Even before setting foot on campus, college students are warned about peer pressure. The danger of peer pressure is its ability to normalize harmful behavior. However, just as the development of the atomic bomb resulted in the creation of a clean energy alternative, our collective understanding of this psychological weapon gives us an opportunity to use its power for good. While peer pressure can normalize harmful behavior, it can also effectively normalize healthy behavior. The same way that there are dangers to the use of nuclear power, there are admittedly potential flaws to using peer pressure in the pursuit of a positive goal. However, it is overall an effective tool that acts as a guiding force for the uninformed in determining acceptable behavior.
Robert Frank, a Cornell University economics professor, supports this idea by arguing that peer pressure can be used to mobilize the fight against climate change. With regards to installing solar panels, recycling more, eating less meat or taking public transportation, Frank emphasizes that “if your peers see you engaging in these behaviors, they’re more likely to follow suit.” The same principles of peer pressure in the fight against climate change can be applied to the fight against racism. If your friends see you engaging in anti-racist behaviors, they’re more likely to follow suit. This is the phenomenon of positive peer pressure: the ability of pressure from one’s peers to influence one to do something positive. Positive peer pressure has proven to be a necessary and effective tool in mobilizing our nation’s most recent push in the fight against systemic racism.

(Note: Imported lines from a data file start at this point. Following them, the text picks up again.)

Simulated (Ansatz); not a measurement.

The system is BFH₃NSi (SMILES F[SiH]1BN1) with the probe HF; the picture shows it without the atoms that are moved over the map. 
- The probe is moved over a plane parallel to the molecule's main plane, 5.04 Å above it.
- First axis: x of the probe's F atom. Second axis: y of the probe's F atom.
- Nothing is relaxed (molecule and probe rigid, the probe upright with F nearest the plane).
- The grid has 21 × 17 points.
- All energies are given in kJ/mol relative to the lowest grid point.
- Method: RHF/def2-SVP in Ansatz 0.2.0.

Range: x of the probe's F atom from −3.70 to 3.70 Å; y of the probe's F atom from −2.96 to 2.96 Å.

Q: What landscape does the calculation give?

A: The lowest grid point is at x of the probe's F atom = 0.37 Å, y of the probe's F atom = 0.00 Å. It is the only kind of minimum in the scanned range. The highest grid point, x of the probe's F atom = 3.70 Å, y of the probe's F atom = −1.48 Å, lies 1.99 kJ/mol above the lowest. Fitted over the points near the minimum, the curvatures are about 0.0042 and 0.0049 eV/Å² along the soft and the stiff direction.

Since the murder of George Floyd, there has been a wave of positive peer pressure across social media platforms, disrupting the usual feed of largely mindless content. There are petitions to sign, organizations to support and educational resources to consult. Consumers of social media are asked to reflect, participate and call upon their friends to do the same. With each refresh, users feel an inevitable pressure to not hide behind a like, comment or follow, but to act in support of the Black Lives Matter movement.
Positive peer pressure on social media has become a means through which people can hold one another accountable in the fight against racism. The most public example of this was in the case of NFL star quarterback Drew Brees. In an interview on June 3, the day after all of social media paused to consider the persistence of systemic racism in our nation, Drew Brees called national anthem protests “disrespectful.” Brees had made similar comments condemning Colin Kaepernick in 2016, but faced little backlash at the time. This time, after a storm of peer pressure in the form of backlash on social media, he was held accountable. Brees apologized the next day, saying his comments were “insensitive and completely missed the mark.”
I support the use of positive peer pressure in the fight against racism, but I recognize the counterarguments that exist. As I see it, there are two relatively minor flaws in using this tactic, and a third flaw that is of utmost significance. The first flaw is that, in theory, positive peer pressure shouldn’t have to be used. Drew Brees should have gotten it right the first time. While I understand this argument, as a white man who will never completely understand the lived experience of racism, I know what it’s like to get it wrong when discussing race. Positive peer pressure, while it wouldn’t have to exist in an ideal world, provides an avenue through which privileged individuals like myself can educate and better themselves.
The second minor flaw is that positive peer pressure creates an environment in which it becomes difficult to distinguish between activism and performative activism — the practice by which people participate in activism to increase or protect one’s social capital rather than for true devotion to the cause. Intention, not just action, matters in the fight against racism. In an ideal world, all anti-racist action would be done with the best of intentions. However, intentions are a mystery, actions are much easier to measure and anti-racist action with selfish intentions is better than no anti-racist action at all.
The final flaw in using positive peer pressure to generate anti-racist action is that it is most effective in public forums. This flaw is much more difficult to argue against than the previous two. Put simply, in the absence of peers, peer pressure has much less of an influence. Right now, anti-racists are producing a high level of anti-racist action, but what happens when these people aren’t around?
This reality of the required presence of peers in the function of positive peer pressure is particularly troubling because a voting booth — a key breeding ground for change — is a private space. Inside the voting booth, there is no accountability. Our current president is campaigning on the existence of a “silent majority” because, within the walls of a voting booth, that silent majority is able to resist the forces of positive peer pressure and keep racists, like Donald Trump, in office. In order for the recent upturn in anti-racist activity to make a tangible impact on the ballot box, the anti-racist voices of our peers must be internalized, not just retweeted. Even after ballots are cast, positive peer pressure must persist.